However, prices are still around 30% below the peaks they enjoyed the previous year.

 ASB economist Nathaniel Keall said the more bullish growth outlook for dairy has a lot to do with changing expectations around what monetary policy will do.

“Markets have become more bullish that rates won’t need to move as high, and the global economy might manage the fabled ‘soft landing.’ 

“Traditionally ‘safe’ assets like government bonds and the US dollar are out of favour, and ‘risk’ assets like equities and commodities are back in vogue.”

At the recent GDT auctions, the main feature was the absence of Chinese purchases. Over the past three months, the world’s largest dairy importer has purchased less than 40% of the whole milk powder (WMP) on offer at each auction, versus a historical average of 55-60%, he said.

“We’ve twice revised our 2023/24 milk price forecast since our last report. The recent uptick has also pushed our forecast for the 2025 season higher to a fairly robust $8.30/kg MS.”

In other commodities, red meat looks to have been harder hit than others with the average producer earning a little over 9% less than they were at this point in the previous season – and as much as 21% below what they could hope to be paid at this stage in the 2022 season. 

“Lower demand has crashed into stronger meat supply in many parts of the world. Oversupply has been an acute issue in the Australasian lamb market, explaining the sustained weakness in lamb prices.

“Australian lamb production rose a whopping 13% to record highs in calendar year 2023, releasing a glut of supply onto global meat markets and placing downward pressure on wholesale prices.”

The downturn in forestry prices came earlier – and hit harder – than the softening in other commodities, particularly given the concentration of the sector in China.

“With Chinese economic activity projected to slow in 2024 (albeit not as much as previously expected), and the Chinese property market not looking particularly flash, we are expecting modest support from the export market.

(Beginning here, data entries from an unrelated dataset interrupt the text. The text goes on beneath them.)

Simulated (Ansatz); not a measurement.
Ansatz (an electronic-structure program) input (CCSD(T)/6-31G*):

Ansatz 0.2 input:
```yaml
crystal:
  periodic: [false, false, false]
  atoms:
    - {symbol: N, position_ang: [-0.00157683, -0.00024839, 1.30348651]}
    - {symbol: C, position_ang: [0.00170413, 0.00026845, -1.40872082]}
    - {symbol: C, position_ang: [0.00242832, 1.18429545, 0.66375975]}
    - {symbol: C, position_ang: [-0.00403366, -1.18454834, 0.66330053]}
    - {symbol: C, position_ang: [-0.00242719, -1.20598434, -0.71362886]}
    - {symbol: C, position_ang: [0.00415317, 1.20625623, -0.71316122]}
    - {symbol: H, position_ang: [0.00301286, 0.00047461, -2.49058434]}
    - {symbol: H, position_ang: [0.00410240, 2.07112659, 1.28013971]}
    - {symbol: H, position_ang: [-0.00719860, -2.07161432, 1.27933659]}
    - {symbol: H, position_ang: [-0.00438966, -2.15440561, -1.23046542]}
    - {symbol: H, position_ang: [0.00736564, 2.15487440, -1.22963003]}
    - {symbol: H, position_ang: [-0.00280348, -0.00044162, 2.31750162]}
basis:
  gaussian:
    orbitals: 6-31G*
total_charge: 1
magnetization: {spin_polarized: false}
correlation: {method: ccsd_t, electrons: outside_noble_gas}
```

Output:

He was anticipating a slightly more supportive environment domestically. 

“With OCR cuts likely in the second half of the year, we expect house prices to gain ground over the course of the year somewhere in the region of 7-8%. 

“That’s a much slower upswing than during the last house price cycle, but should bolster construction activity and ultimately domestic demand for New Zealand forestry products to some degree.”